The Importance of Tire Pressure in Preventing Apparatus Rollovers
BY JASON ESTEP
Today’s fire apparatus are built to the strictest safety standards of any industry, yet we still continue to experience major apparatus incidents.
We see them in our news feeds on nearly a daily basis. This serves as a constant reminder that our first task in any response is to arrive safely. Why does this continue to occur?
While there are many contributing factors, such as training, speed, and apparatus deficiencies, one simple factor is often taken for granted: tire pressure. National Fire Protection Association 1901, Standard for Automotive Fire Apparatus, general requirement 4.13.4 requires that each tire on the apparatus must be equipped with a visual indicator or monitoring system that indicates tire pressure. This makes it easier than ever to check air pressure, but are we correcting it?
My experience is that we are not, which is putting our firefighters and apparatus at a much greater risk of accidents. A tire depends on proper air pressure to give it a structurally sound shape. Improper tire pressure can increase braking distance, create less responsive steering, cause increased tire wear, and influence poor fuel economy. Underinflation also allows the sidewalls to excessively flex, which generates heat. High heat can cause tread separation and blowouts, often leading to apparatus rollovers. This problem is compounded on large apparatus like aerial devices and tankers (tenders). The tire’s air pressure is what determines the gross vehicle weight rating (GVWR) of an apparatus, not the axles. Tire manufacturers are required to brand the maximum weight-carrying capacity of a tire at its maximum safe air pressure into the sidewall of the tire. In addition to this, they often will publish load and inflation charts that will correlate the weight capacity of a tire as tire pressures decrease. Charts 1 and 2 are for an 11R22.5 tire, common to many apparatus, including a front-line engine on my department.

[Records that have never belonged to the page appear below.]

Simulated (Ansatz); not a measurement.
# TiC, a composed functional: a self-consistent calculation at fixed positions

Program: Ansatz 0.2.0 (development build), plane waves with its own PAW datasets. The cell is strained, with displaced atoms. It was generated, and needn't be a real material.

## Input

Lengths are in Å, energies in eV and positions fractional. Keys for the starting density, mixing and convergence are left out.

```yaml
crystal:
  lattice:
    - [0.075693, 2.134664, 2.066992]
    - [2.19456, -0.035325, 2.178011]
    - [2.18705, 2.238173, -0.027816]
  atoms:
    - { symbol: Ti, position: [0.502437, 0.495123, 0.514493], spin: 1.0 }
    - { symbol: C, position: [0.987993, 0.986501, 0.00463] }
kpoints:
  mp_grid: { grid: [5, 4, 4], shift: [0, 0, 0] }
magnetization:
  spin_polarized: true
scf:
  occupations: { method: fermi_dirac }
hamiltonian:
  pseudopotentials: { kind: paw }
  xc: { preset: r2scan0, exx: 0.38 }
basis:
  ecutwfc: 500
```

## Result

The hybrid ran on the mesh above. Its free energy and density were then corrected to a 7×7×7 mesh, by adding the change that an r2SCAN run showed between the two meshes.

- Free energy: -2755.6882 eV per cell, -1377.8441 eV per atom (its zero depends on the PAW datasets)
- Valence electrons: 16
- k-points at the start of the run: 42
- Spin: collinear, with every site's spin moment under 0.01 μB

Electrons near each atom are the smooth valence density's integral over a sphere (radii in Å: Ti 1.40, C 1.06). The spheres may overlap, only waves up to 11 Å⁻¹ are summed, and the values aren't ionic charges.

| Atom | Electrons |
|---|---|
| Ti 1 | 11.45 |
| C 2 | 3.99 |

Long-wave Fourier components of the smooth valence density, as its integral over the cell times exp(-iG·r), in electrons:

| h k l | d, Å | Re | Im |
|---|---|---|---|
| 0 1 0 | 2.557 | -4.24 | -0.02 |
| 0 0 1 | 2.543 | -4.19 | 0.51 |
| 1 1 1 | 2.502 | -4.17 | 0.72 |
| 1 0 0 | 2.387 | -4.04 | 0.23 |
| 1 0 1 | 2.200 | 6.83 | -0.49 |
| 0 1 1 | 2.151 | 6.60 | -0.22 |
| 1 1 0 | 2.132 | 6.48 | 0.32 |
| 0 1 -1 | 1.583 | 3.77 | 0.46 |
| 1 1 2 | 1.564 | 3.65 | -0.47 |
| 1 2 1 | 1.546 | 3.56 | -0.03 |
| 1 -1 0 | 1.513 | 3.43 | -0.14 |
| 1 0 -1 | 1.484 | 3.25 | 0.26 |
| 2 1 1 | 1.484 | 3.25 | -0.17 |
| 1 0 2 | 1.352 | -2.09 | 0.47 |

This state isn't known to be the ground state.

My department’s engine is a commercial chassis apparatus built by a major apparatus builder. It has a 12,500-pound front axle, with tires rated at 6,175 pounds at 105 pounds per square inch (psi) of maximum air pressure, meaning that both tires combined can carry 12,350 pounds. If you reference the inflation chart, a mere 5 psi of air pressure loss puts the apparatus below the GVWR of the front axle! We recently upgraded the front tires to 120-psi tires, which if you reference Chart 2, increased the front axle rating to 13,220 pounds at 120 psi, meaning that it is much more forgiving to a couple psi of pressure loss.